The London Perl and Raku Workshop takes place on 26th Oct 2024. If your company depends on Perl, please consider sponsoring and/or attending.
[This document was originally written so as to more clearly define the
specification for a fuzzy idea I had. It seems also pass as a
reasonable description of how to perform DNS tunneling and the
techinical limitations and hurdles.]

How does the DNS tunnel work?

There are three hosts involved in DNS tunneling, the client, the server, and
the DNS server. We will call these hosts A, B, and D.

The client is the box on the inside of a walled garden or other restricted
setup that does not allow the required level of Internet access. It is one
endpoint of the tunnel.

The walled garden normally provides a DNS server for clients in the walled
garden to look up names of services within the walled garden. This host will
often also perform DNS queries on the public Internet.

The server is a host on the outside. It acts as an authoritative DNS server
and participates in the public Internet's DNS by having appropriate NS
records pointing at it.

When A wants to send an IP packet to B, it will encode the IP packet into a
DNS name. This name will be within the domain that B is authoritative
for. It will then send a TXT query for that name to D. As D is a recursive
resolver, it will (after following the DNS delegation chain) ask B. B then
decodes the DNS name to extract the packet.

The encoded DNS hostname has to fall within the usual conventions for DNS
queries. Since it is not an A, MX or NS query, the limitations on characters
in hostnames as per RFC822 and HOSTS.TXT formats does not apply, but the
limitations on name length, DNS packet size (512 bytes) and length of a
component do apply.

A scheme that fits the requirements is one where the packet is base64
encoded, a period inserted every 31 characters, and the DNS domain appended.
The MTU is usually around 150-160 characters.

Host D is going to expect a response to the DNS query. Thus, B has to
respond to it within a reasonable timeout. Assuming D is running BIND, this
means that D has to receive a reply to a query within five seconds of D
sending it. This would imply that B has about 1-2 seconds to decide what to
return - this provides a return channel.

When B wants to send an IP packet to A, it will encode the IP packet into a
TXT response and return that to D in response to a previous DNS query. D
will then return it to A.

The encoded DNS hostname has to fall within the usual conventions for DNS
responses. The important one is the size of the DNS response, which as the
response contains the DNS query, will be reduced in size by the size of any
query it might be responding to.

A scheme that fits the requirements is one where the packet is base64
encoded. The MTU is slightly more than for the forward channel, but for
sanity should probably be kept the same.

This boils down to A being able to send packets to B as often as it likes,
but B can only send packets to A in response to a packet sent from A, and B
has to send packets to A in response to a packet from A, even if it has
nothing to say.

As it happens, TCP handshaking will mostly ensure this works. A will send a
query (e.g. a HTTP request) and B will reply (with the web page). TCP flow
control will ensure there's packets being bounced both ways even when
traffic is only flowing one way down a TCP connection.

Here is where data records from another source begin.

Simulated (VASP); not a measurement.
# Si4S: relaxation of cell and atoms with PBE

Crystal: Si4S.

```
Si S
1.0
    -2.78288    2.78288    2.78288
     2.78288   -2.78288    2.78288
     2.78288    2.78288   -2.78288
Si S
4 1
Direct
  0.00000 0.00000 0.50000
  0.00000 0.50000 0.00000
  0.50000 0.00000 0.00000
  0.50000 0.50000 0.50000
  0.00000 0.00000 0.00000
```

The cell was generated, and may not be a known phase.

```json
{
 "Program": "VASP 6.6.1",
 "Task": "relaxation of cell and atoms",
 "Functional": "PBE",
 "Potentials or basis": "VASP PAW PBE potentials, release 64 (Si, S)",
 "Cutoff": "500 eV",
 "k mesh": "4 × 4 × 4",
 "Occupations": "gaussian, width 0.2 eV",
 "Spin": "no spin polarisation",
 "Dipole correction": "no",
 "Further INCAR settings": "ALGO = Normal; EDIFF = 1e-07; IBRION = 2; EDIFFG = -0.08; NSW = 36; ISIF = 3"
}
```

But there will be occasions where B wants to send to A but there's no query
waiting to be answered. So A has to periodically send null queries to check.

The algorithm is thus as follows:

Server:

The server initiates processing when it receives a packet from the client.
The packet is decoded and handed to the kernel.

The kernel is then queried for how many packets are queued waiting to go
out. If there's a packet, it returns that in response to a query, otherwise
it'll wait a while to see if one turns up. A suitable delay is 2s. If
there's none after that time, an empty response is sent. Either way, it also
includes in the response the number of packets left in its queue, so that
the client knows how many queries it needs to make to clear it.

Client:

The client initiates processing when it receives a packet from the kernel, a
response from the server, or just periodically on a heartbeat.

Packets from the kernel are encoded and sent to the server immediately.

Packets from the server are decoded and sent to the kernel immediately. If
the server indicates that it has more packets to send, null queries are made
immediately to collect them.

When otherwise quiet, periodic null queries are made to see if there's any
queued up data on the server. The delay depends on how long the client is
happy to delay inbound connections for. This probably should not be more
than about 60s.